|Since the war began in Iraq, there have been several stories about how the indigenous people of the area have struggled to survive because of the Islamic extremism that has emerged against Christians. One issue raised is the survival of the Aramaic language, still spoken by Assyrians, Chaldeans, and Arameans, primarily during church masses. The Wall Street Journal has an interesting article about the current state of Aramaic in Iraq found here (WSJ, Jan. 10, 2012). I first wrote about the preservation of Aramaic almost 10 years ago. Here’s my story (Daily News, Nov. 17, 2002):
Within the peaceful walls of a Burbank church banquet hall, the soft murmurs of a language spoken by Jesus and his disciples can still be heard.
And in a church classroom in Tarzana, the scene is the same. Children memorize prayers and train the muscles of their tongues to learn the language spoken by their forefathers.
|Despite a slight difference in pronunciation taught to the students of both churches, the goal is the same: to speak, read, write and preserve Aramaic, a 3,000-year-old language that has quietly survived, even as war, assimilation and time have almost silenced its speakers. “My grandfather translated a lot of books into Aramaic,” said 25-year- old Tracy Grair, who drives from Camarillo each Monday night to take classes at Burbank’s St. Ephraim Syrian Orthodox Church. “Learning the language helps me to understand who he was. It’s a part of who I am.” Once the lingua franca of the Middle East, Aramaic thrives now within church walls of villages of Northern Iraq, Eastern Turkey and Syria, and also in the United States, where Assyrians, Chaldeans and Aramaens still use the language as part of their liturgy. But scholars believe its very existence hangs by a fragile thread.
“I wouldn’t say Aramaic is a dead language now, but it is in a precarious situation,” said Yona Sabar, professor of Hebrew and Aramaic languages at the University of California, Los Angeles.“I think the chances of its survival are doomed.”
Sabar points to several factors, including centuries of persecution of Middle Eastern Christians, which has forced speakers of Aramaic to scatter across the world.

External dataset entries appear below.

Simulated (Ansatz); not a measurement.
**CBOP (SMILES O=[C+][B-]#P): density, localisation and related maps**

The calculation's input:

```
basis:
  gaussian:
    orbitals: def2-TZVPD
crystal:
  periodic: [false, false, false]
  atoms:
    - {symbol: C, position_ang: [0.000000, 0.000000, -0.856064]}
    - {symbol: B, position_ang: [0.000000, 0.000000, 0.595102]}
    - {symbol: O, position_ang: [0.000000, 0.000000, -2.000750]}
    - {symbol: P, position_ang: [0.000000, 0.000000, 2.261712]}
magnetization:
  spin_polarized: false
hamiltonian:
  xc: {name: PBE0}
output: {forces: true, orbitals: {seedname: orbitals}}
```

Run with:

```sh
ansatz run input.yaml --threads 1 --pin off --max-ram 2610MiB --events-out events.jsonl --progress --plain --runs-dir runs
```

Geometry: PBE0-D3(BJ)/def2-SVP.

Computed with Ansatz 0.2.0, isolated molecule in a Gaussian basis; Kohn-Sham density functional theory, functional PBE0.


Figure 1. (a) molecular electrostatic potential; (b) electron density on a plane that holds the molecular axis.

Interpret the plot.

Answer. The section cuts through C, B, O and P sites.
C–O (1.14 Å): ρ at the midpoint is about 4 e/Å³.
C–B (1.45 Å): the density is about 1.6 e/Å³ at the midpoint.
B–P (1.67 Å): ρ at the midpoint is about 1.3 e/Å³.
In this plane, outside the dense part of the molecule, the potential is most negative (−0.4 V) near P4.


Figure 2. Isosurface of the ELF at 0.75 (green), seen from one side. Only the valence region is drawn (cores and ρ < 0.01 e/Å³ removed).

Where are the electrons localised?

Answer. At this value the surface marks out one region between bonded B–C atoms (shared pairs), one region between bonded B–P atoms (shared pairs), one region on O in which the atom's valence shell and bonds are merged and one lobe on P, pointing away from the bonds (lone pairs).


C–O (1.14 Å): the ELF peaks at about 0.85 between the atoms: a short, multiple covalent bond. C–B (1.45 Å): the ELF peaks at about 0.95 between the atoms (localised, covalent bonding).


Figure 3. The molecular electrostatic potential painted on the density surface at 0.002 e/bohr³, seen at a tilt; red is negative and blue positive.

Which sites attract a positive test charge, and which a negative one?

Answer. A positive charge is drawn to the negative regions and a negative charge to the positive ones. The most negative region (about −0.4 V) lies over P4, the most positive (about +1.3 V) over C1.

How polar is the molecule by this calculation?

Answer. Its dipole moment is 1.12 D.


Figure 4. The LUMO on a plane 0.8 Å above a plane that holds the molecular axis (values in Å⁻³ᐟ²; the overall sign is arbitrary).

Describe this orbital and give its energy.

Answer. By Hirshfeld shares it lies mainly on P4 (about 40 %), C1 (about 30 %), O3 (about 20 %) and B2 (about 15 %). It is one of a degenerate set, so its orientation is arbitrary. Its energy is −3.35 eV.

In the Mideast, Aramaic-speaking villagers who move to big cities in search of better opportunities must learn to speak Arabic in order to survive, Sabar said.
Under Iraqi strongman Saddam Hussein’s regime, Assyrians, who speak a modern version of Aramaic, have been assimilated. Many have been forced to take on Arab surnames and are referred to as Christian Arabs, which they are not, Sabar said.
At one time, Assyrian priests were killed if they were caught copying Bibles written in Aramaic, said the Rev. George Bet Rasho of St. Mary’s Assyrian Church of the East in Tarzana. Priests and deacons memorized the words and passed them down orally.
“Our people have been struggling so much to preserve our language, which is a part of our culture,” Bet Rasho said. “Because we have no land, no real country of our own, we are losing the language. We have mixed in the languages of the regions where we have lived.”
And yet, like hope, Aramaic lives on in some corners of the United States.
“Living in the West has helped us a lot,” said Bet Rasho, who teaches Aramaic to children, some of whom he hopes become deacons and priests. “In church, we use books that are pure Aramaic and that have never been translated. And the Internet is a safe place for us. That is where we unite. The opportunities for us there have been great.”